A Times Roman Romance


I have always been a fan of the Times Roman typeface.

Even before the home computer took off on its sprint to ubiquity, back in the Dark Ages of the 1970s and 1980s when I thought I had a career as a typesetter, I admired the crispness of the font and the way the serifs march across the page like an endless rank of Roman foot soldiers.  (Don’t feel badly if you don’t know what a typesetter is.  It is an ancient line of work that goes back to the time of Gutenberg, but barely exists anymore in the United States.  I hate you, Microsoft Word.)

Some folks eschew Times Roman, claiming that it is unbearably mainstream and boring, the typeface equivalent of a stodgy Wall Street banker in a three-piece suit.  Well, just remember that said stodgy banker is earning millions of dollars a year and living in a penthouse suite, while Comic Sans and Poor Richard are selling their artwork on the sidewalk and living off the nickels that passersby toss into their tip cups.

Those who can’t stand my friend TR can always defect across the tracks to the land of Arial.  You think Times Roman is boring?  Arial doesn’t even have serifs, for heaven’s sake.  Because Sir Arial goes stumping across the page without feet, some insist that it is a cleaner typeface for the purposes of business correspondence.
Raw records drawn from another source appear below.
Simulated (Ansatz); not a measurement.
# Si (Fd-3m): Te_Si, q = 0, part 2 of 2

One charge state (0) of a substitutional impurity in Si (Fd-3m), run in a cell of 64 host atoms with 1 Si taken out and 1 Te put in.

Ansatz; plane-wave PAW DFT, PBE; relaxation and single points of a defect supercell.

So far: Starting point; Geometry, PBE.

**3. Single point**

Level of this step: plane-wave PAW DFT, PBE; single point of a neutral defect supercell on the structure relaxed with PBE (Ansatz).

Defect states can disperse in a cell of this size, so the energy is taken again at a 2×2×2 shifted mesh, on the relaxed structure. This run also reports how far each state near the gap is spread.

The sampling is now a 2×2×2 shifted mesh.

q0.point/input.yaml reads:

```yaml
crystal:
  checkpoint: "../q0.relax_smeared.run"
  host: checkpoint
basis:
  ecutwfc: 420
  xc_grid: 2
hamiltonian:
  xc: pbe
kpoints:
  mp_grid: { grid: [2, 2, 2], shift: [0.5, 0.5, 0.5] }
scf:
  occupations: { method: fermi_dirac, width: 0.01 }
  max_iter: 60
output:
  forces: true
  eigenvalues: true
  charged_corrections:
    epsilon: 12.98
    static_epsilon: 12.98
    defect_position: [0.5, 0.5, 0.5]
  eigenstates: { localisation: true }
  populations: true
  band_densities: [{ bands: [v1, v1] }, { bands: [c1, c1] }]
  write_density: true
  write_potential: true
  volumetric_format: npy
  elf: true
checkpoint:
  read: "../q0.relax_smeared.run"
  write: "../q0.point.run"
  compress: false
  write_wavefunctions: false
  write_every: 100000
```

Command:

Now, I’m not prejudiced or anything.  I have lots of friends that are sans serif fonts.  Just last week I was chatting with Tahoma over in a footnote (I just had to rub it in by taking a footless font out to a footnote) and once I had a few too many at a pica bar and inadvisably went all right justify and everything with Verdana.  You can bet I regretted that one in the morning.

To me, Arial is the nebbish of fonts, the nondescript mouse who gets dizzy in revolving doors and still has its momma wash its ascenders at the age of forty.

There are sophisticates out there who are tired of the constant bickering between Times Roman and Arial, yell for a pox on both their houses, and run off to have tawdry affairs with Calibri and Palatino.

I don’t approve of this profligate kind of behavior, mind you.  But I do see where these folks are coming from.  After all, it’s gotten to the point where TR and Arial remind me of the Republicans and Democrats in Congress.  They sit across the aisle from each other, call each other names and spend more time blustering and filibustering than getting anything done.

Call me narrow-minded, but I am not one of those fence sitters who stay home on Election Day or throw away their votes on the likes of Viner Hand Tooled.  I have staked out my position in favor of Times Roman and I’m stickin’ to it.

Those who don’t like it can go to Helvetica and leave me the Helios alone.



One thought on “A Times Roman Romance

  1. Good morning Son,
    My font of choice is definitely Times Roman. I use it consistently.
    I’ll be a cheerleader on your team any time. You can count on me!